Dance Review: PNB's 'Coppélia' charms with magical sets, costumes and dancing
Pacific Northwest Ballet's 'Coppélia,' with magical new sets and costumes by Roberta Guidi di Bagno and stellar dancing, does justice to the 1974 version choreographed by George Balanchine and Alexandra Danilova for New York City Ballet.
Seattle Times arts writer
'Coppélia'7:30 p.m. Friday and Saturday and June 10-12, 2 p.m. Saturday and June 12, 1 p.m. June 13, Pacific Northwest Ballet, McCaw Hall, 321 Mercer St., Seattle; $25-$160 (206-441-2424 or www.pnb.org).
Dance Review |
If sets and costumes could dance by themselves, Roberta Guidi di Bagno's designs for Pacific Northwest Ballet's new production of "Coppélia" would surely do so. The sets — a whimsical village of porcelain-like houses, a cobwebby lair, a village square hung with exuberantly painted bells — shimmer with soft colors; the costumes, in lilacs and corals and whispery greens, sparkle as if sprinkled with fairy dust. Under Randall G. Chiarelli's artful lighting, this magical world shines in daylight and glows at twilight. You believe that here, just perhaps, a doll could indeed come to life.

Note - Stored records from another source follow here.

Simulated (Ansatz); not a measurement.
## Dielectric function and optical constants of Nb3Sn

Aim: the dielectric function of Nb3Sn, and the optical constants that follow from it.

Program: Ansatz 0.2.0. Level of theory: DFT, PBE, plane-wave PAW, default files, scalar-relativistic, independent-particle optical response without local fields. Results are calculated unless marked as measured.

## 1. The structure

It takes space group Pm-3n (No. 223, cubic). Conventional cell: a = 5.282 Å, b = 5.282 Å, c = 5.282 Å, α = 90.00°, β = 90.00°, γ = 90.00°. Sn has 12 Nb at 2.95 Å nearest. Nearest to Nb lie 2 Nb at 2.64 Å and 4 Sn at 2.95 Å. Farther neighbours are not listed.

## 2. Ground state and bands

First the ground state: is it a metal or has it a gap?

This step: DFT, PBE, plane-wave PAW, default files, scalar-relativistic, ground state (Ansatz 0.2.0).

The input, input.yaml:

Lovely as they are, sets and costumes do not in themselves a ballet make — and luckily, "Coppélia" charms on the dance front as well. Created in the 19th century, the ballet is a joyful comedy about coquettish Swanilda, her impetuous suitor Franz, and the eccentric toy-maker Dr. Coppelius, presented here in a 1974 version choreographed by George Balanchine and Alexandra Danilova for New York City Ballet. (PNB previously performed, some years ago, a version by Kent Stowell.)
Kaori Nakamura, who's danced like a demon this season, was delicate perfection as Swanilda, with a face as fleet as her feet. When Swanilda, finding the key to Coppelius' house, decides to enter, you see the idea occur to her like a dainty chime being struck. (Sadly, Nakamura was injured midperformance — though she covered it beautifully — and will not dance again for the rest of the run.) Jonathan Porretta, as Franz, tossed off his soaring jumps with boyish flair. The two have a gentle pas de deux in Act III, complete with a lovely lift in which she appeared to be floating in the air behind him, followed by trading catch-me-if-you-can solos that left the dancers and the audience breathless. PNB artistic director Peter Boal, making his character-role debut as Dr. Coppelius, had a funny, bobbly walk and a sweet poignancy as the toy-maker believed, fondly smiling, that his doll Coppélia had come to life (it's really Swanilda in disguise).
Though there was some bumpiness in the Act I corps (a handheld line of ballerinas in grand jeté didn't have the precision and impact that it should have), the ballet's charms never flagged. (Nor did the PNB orchestra, making spirited work of Léo Delibes' score under Nathan Fifield's baton.) And the magic deepened in the final act as 24 young PNB students took the stage, beaming as they elegantly bourréed. Just as a doll became a girl (or seemed to) — girls become dancers, before our eyes.